Wednesday, May 01, 2013

standby for terror


It’s haunted.
I might believe it, too, if I didn’t know just how buggy these new vehicles are. For whatever reason, the scene lights come on spontaneously, the doors lock and unlock independently, the interior lights cut out, and – most embarrassingly – the bull horn sounds on its own, when you’re waiting in traffic, or maybe waving an elderly pedestrian to cross.
I suppose if there were any place that should be haunted, it’s an ambulance. But there’s something so utilitarian about them, so ruthlessly lit up, that along with all those other liminal places – the operating theatre, the resus room, the mortuary – they all feel about as free of earth-bound spirits as they are of pets. I wouldn’t take a nap in the back of an ambulance, but that’s not because of the things that have happened there, more the long gaps between each deep clean.
Apart from this haunted ambulance, and that episode when two paramedics were called to an exorcism and a sofa flew at them across the room, there’s The Story of The Haunted Standby Point.
It’s a lonely place to the east of the city, a bleak little parking area between a stretch of woodland and an ancient pond. Apparently two ghosts favour this spot – a woman who was killed in a motorcycle accident and a woman who drowned herself in the pond. I’ve not seen either, but apparently The Ghostly Motorcyclist lies by the side of the road and then disappears when anyone stops to help, and The Drowned Woman rises up from the tangled shore of the pond with her arms raised out Scooby-Doo style. It’s tempting to think maybe the motorcyclist was killed swerving to avoid The Drowned Woman, but there’s no way of knowing, except to say that The Drowned Woman is wearing a voluminous Victorian dress, and The Ghostly Motorcyclist helmet and jeans, so the one obviously predates the other. On the other hand, maybe the only connection is that the standby point is in some kind of geographical/spiritual anomaly, some little kink of gravity that encourages the retention or production of ghosts. It certainly feels ghost-friendly, especially in the early hours, with a mist hanging over the surface of the pond, and crows rawking overhead. There’ve been so many sightings now that no-one will go there. Control have given up trying to enforce it, and removed it from the list.
Whether it’s true or not, it’s a satisfying kind of victory that at least one roadside standby point has gone. And even more satisfying that the reason is so extraordinary. It’s given me hope I could start a rumour about another standby point we hate.
The ambulance trust hires the lobby of a charity in a tiny terraced office in an old part of town. We get sent there at night if there’s no work, which these days is pretty rare. It can be creepy on your own in that building, especially when the robotic door closures take so long to work. If you use the toilets deep in the building, and then come back into the lobby to sit down, it’s a full five minutes before the inner doors slam shut. It wouldn’t take much to conjure up a restless spirit, whose torment these past hundred years or more has been to wander around an empty building at night randomly slamming doors.
Taking a practical view (which I have to do whenever I freak myself out with these things), surely there can’t be many spots that haven’t experienced a death of one sort or another. If a ghost was created every time there was a death, there’d scarcely be time to scream before you turned round, drew breath and screamed again. Ghosts would be everywhere, and they’d have to work a lot harder to get our attention.
Maybe they are everywhere, but only certain sensitives can see them, like Derek Acorah, or our dog, Buzz, who’ll suddenly bark for no reason, as if something’s snuck in the room while you were dozing off and vulnerable.

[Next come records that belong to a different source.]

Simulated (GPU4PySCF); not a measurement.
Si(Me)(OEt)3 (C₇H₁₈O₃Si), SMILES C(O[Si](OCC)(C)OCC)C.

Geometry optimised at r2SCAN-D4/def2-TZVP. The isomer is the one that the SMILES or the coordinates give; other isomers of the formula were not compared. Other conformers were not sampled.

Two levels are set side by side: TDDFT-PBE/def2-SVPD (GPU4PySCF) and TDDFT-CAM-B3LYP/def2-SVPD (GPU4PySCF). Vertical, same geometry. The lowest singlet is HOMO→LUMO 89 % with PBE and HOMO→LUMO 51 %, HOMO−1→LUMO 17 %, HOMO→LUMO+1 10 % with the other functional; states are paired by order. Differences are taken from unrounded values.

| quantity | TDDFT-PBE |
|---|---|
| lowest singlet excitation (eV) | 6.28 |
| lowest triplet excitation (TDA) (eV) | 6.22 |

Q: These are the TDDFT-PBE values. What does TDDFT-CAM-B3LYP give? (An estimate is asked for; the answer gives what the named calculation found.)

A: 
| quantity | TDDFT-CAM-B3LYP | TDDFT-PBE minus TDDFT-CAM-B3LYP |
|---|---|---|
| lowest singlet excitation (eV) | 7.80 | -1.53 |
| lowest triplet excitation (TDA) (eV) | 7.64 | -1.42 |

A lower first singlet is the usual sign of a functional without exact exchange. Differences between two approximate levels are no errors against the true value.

Anyway, the point is, never, ever leave your keys in this truck. Which is probably good advice, ghost or no ghost.

And don’t do standby at night.

7 comments:

Spence Kennedy said...

Hi Petrolhead!
Erm... I haven't posted your comment because it has some identifying details. Sorry! (email me if you want more info...!)
Can you comment again but leaving out the names?
Cheers
S

jacksofbuxton said...

I'll leave the ghost stories to this man

Spence Kennedy said...

An absolute master. Cheers for the link, Jacks. I'd forgotten how good he was.

Daniel Rutter said...

Our cats see things that aren't there, too, but my favoured explanation for this is that housecats are finely-tuned lightning-fast reflex hunting machines with nothing to do and extremely small brains.

And if that ambulance's electrical problems mean it's haunted, then every Jaguar from 1981 back requires a maximum-priority call to the Ghostbusters.

Spence Kennedy said...

You're right, DR. There's a rational explanation for everything, even cats.

It just seems that the more sophisticated and more expensive these vehicles get, the more unreliable they become. Our ambulances are also plagued by door alarms. I've must've climbed the equivalent of Everest getting in and out to re-slam them to shut the alarm up.

If ever I come into some money I'm going to commission NASA to build me a car. Those moon buggies absolutely can NEVER go wrong. And I bet they're be easy to park, too.

petrolhead said...

Oops, sorry Spence!

Basically, the staff toilet upstairs at my EDC was thought to be haunted by the ghost of a prisoner hanged on the site centuries ago. At night we all refused to go up there, so had to use the disabled toilet!

Spence Kennedy said...

Thanks v much, PH!

You have to feel doubly sorry for that prisoner, though. Hanged, to start with, and then doomed for all eternity to haunt a bunch of toilets. Although to be fair, it was probably a forbidding prison all those years ago. No change there, then ;)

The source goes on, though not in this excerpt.